Works in Progress
How to Keep Your UFO Pile From Growing Out of Control
Every quilter knows the acronym. A UFO is an UnFinished Object: a project you started with enthusiasm and then set aside when life got busy, a new idea caught your eye, or a tricky step made you lose momentum. Having one or two or even five UFOs is completely normal. The trouble starts when the pile grows quietly in the background until it feels like a stack of guilt in the corner of your sewing room.
The good news is that a manageable UFO pile has very little to do with discipline or willpower. It comes down to a few simple habits that keep your projects visible and your commitments realistic. Here are four habits that work.

Habit 1
Set a real Work In Progress limit
The single most effective thing you can do is decide how many projects you are willing to have open at once. This is your WIP limit, and it is the quiet engine behind a tidy sewing room.
Pick a number that matches your actual pace, not your ambitions. For some quilters that is three. For others it is five, or somewhere in between. There is no correct answer, only the number that feels honest for the season of life you are in right now.
The important part is to treat the limit as a real constraint rather than a gentle suggestion. That means one firm rule: do not buy supplies or fabric for any project beyond your WIP limit. The moment you commit money or materials to a project, it counts against your number. When you are at your limit, you are closed for new starts until you finish something. This one boundary does more to shrink a UFO pile than any amount of weekend sewing, because it stops the pile from growing faster than you can work through it.
Habit 2
Keep a future Ideas List
Of course, inspiration does not wait politely for you to have an open slot. You'll see a pattern you love, a fabric line you cannot stop thinking about, or a color combination that demands to be made into a quilt. Telling yourself "no" over and over is no fun, and, frankly, it rarely works!
So instead of starting the project, capture the ideas and inspiration of it. Keep a future projects idea list where every new spark gets a home. Save your inspiration photos, jot down the pattern name, note the fabrics and colors you have in mind, and record any sizing or recipient details while they are fresh. The idea is safely stored, and you have not added another open project to your pile.
In Quiltacy, this future projects idea list is easy to create: make a new WIP record for the idea and set its "Priority" to "Someday." It can then wait in your archive, fully fleshed out. Then, each time you finish a WIP and free up a slot, you get to do the fun part: open your WIP log, look at your "Someday" projects, and choose which one you're most excited about next.
You are still saying yes to inspiration. You are just saying it on your own schedule, without blowing your budget.
Habit 3
Track your UFOs
A UFO pile feels overwhelming largely because it is vague. You half-remember a stack of blocks that need sashing, a quilt top waiting to be basted, and something in a bin you haven't opened in a year. The not-knowing what is still left to do is the mentally heavy part.

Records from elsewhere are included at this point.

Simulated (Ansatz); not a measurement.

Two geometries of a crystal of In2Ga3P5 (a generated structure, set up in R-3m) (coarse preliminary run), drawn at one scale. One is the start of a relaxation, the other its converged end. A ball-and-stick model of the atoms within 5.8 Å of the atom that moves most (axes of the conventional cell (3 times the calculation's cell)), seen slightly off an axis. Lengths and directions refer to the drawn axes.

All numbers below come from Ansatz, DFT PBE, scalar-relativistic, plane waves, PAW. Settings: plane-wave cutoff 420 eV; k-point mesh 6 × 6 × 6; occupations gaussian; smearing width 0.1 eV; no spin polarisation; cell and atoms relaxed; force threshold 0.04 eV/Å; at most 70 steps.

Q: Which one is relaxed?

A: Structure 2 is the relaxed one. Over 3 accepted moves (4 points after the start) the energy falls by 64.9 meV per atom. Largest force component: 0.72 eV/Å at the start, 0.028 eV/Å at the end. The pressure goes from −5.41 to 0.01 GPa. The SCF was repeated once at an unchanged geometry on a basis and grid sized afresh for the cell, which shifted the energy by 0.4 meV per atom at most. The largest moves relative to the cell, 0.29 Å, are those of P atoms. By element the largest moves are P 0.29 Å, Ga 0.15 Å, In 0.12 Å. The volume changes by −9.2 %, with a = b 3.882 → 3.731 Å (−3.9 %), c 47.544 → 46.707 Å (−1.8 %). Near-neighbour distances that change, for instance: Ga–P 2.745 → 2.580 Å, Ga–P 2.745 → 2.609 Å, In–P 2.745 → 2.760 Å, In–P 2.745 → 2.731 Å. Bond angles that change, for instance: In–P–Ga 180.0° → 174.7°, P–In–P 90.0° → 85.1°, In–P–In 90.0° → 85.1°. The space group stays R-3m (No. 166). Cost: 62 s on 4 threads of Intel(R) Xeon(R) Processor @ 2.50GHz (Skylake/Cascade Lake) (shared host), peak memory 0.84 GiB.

Tracking changes that: when you record every open project in one place, with its current status clearly listed, the pile stops being an abstract source of dread and becomes a simple, finite list. Five real projects with clear next steps are far less intimidating than a fuzzy sense that there are "so many things" unfinished. You can see exactly where each one stands: this one is at the quilting stage, that one needs binding, this other one is waiting on more fabric to arrive in the mail.
That visibility also helps you make better choices. When you can compare your open projects side by side, it is easier to spot the one that is almost done and worth a final push, or the one that has stalled for a reason. When you know you have limited time for a particular sit-down-and-sew session, a clear list of remaining tasks can help you choose the best fitting project for your time.
This type of tracking is built in on Quiltacy: at the top of your WIP Log, there's a WIP Progress Summary. This chart shows you the status of each of your current projects at a glance. It's sorted by the Priority Status you assigned each project, helping you manage any project deadlines.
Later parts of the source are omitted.